Software Composition Analysis (SCA) vs. Java Über Jars

Why Über jars are a challenge for SCA tools?

Introduction

Über jars are a type of reuseable Java library that applications sometimes (knowingly or not) incorporate into their systems. Über jars are particularly challenging for software composition analysis (SCA) tools to understand because their structure and organization are complex.

In this blog post, I explain what über jars are and why they exist, and I provide a mini-benchmark to see how current SCA tools deal with this type of Java library.

1. TLDR 2. Background
3. Why would anyone create an über jar in the first place?
4. Über jars are a challenge for SCA
5. Quick Competitive Check

TLDR

Circa February 2021, both MergeBase and Sonatype use deep binary analysis to measure software composition within über jars.

  • MergeBase is the only SCA tool I observed with comprehensive support for über jars.
  • Sonatype also provides decent support but misses a few obvious cases. (Strangely, their legal analysis completely ignores their über jar results.)
  • OWASP Depedency-Check and JFrog Xray are not bad, but their scanning is based solely on metadata files found inside über jars.
  • Snyk, Mend (previous WhiteSource) and Github Dependabot currently have no ability to understand über jars at all.

ps. I did not benchmark Black Duck (I don’t have access to that tool).

Background

Über jars are the Java equivalent of taking everything in your fridge and throwing it all into your largest pot, giving it a good stir. From an SCA (Software Composition Analysis) perspective, they are a bit of a nightmare.

Recall: normally, you point your SCA tool at a Java jar file (a reusable Java library), and your SCA tool responds by telling you the jar file’s name, version, and known vulnerabilities.
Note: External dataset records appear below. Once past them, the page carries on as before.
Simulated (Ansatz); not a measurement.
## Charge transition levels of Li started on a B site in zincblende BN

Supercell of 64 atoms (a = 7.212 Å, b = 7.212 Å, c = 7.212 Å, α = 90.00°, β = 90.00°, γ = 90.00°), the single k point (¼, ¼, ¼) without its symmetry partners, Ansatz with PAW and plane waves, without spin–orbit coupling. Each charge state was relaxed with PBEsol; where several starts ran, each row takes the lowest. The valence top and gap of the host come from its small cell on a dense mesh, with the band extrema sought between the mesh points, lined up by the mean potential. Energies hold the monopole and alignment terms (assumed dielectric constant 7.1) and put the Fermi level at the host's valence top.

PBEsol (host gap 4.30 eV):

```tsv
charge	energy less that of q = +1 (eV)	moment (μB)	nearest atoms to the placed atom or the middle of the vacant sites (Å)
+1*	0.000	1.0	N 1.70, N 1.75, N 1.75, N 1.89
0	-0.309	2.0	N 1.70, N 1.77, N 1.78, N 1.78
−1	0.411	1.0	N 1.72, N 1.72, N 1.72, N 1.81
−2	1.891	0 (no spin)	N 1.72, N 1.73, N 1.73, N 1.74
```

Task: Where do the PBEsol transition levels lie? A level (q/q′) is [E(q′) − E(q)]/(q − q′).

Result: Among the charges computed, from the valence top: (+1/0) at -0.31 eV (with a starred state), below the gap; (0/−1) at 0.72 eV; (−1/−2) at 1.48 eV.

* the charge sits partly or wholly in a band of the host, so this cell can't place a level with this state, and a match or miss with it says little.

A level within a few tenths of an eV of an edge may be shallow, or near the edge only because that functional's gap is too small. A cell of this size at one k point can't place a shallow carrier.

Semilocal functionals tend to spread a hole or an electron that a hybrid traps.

But what if that single Java jar file is actually an agglomeration of dozens of Java jar files? What if some maniac cracked open all your jar files and poured all their contents into a single mega jar? That’s exactly what an über jar is, and your SCA tool is going to need to reverse-engineer the contents accurately before it can say anything.

Why would anyone create an über jar in the first place?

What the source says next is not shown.